I have this problem: "Shortest path with one skippable edge. Given an edge-weighted digraph, design an E*log(V) algorithm to find a shortest path from s to t where you can change the weight of any one edge to zero. Assume the edge weights are nonnegative."
I don't understand what they want me to do. What does it mean to change the weight to zero? I think that I can change any edge in any shortest path to zero and it will still be the shortest.
First use Dijkstra to find the length S(v) of shortest path from s to v for every vertex v. Then use Dijkstra to find the length T(v) of shortest path from v to t for every vertex v. Then for every edge (v, w) find the sum S(v) + T(w) by using the rules above. Finally, choose the minimum path.
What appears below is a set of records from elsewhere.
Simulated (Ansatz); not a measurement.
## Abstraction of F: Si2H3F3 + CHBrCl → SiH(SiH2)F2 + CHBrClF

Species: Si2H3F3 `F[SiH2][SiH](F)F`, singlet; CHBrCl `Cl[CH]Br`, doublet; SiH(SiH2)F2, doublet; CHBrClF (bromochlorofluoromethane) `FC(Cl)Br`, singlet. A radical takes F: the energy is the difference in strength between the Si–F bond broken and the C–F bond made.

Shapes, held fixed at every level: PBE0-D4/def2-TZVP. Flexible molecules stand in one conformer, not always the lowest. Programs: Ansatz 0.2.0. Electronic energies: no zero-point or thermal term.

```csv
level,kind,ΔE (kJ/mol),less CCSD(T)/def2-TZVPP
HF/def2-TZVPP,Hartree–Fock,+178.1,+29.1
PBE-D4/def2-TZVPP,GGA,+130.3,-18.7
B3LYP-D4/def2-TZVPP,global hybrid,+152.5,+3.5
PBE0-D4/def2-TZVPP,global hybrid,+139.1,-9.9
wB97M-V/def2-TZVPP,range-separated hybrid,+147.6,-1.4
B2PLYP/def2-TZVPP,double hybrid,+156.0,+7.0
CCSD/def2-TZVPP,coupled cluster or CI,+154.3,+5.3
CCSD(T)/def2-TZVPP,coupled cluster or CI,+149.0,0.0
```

Note: In this approach we nullify the edge (v,w) weight and find the shortest path through (v,w)
The problem is simple.
Suppose that you have a shortest path with one skippable edge, p = v1,...,vi,vi+1,...,vm
and (vi,vi+1) is a skipped edge
Obviously, a path(v1,...,vi) is a shortest path between v1 and vi
and a path(vi+1,...,vm) is a shortest path between vi+1 and vm
Define d(x,y) as the length of the shortest path between node x and node y
you can simply find d(s,x) and d(x,t) for all node x by dijkstra algorithm
and now we have to choose the skipped edge one by one.
In other words, the length of the shortest path with one skippable edge is
min( d(s,u) + d(v,t) ) for all edge (u,v) in the graph
and the time complexity is O(E log V) because of Dijkstra Algorithm
The previous answers seem to suppose that Dijkstra gives the shortest distance from every vertex to every vertex, but this is not the case.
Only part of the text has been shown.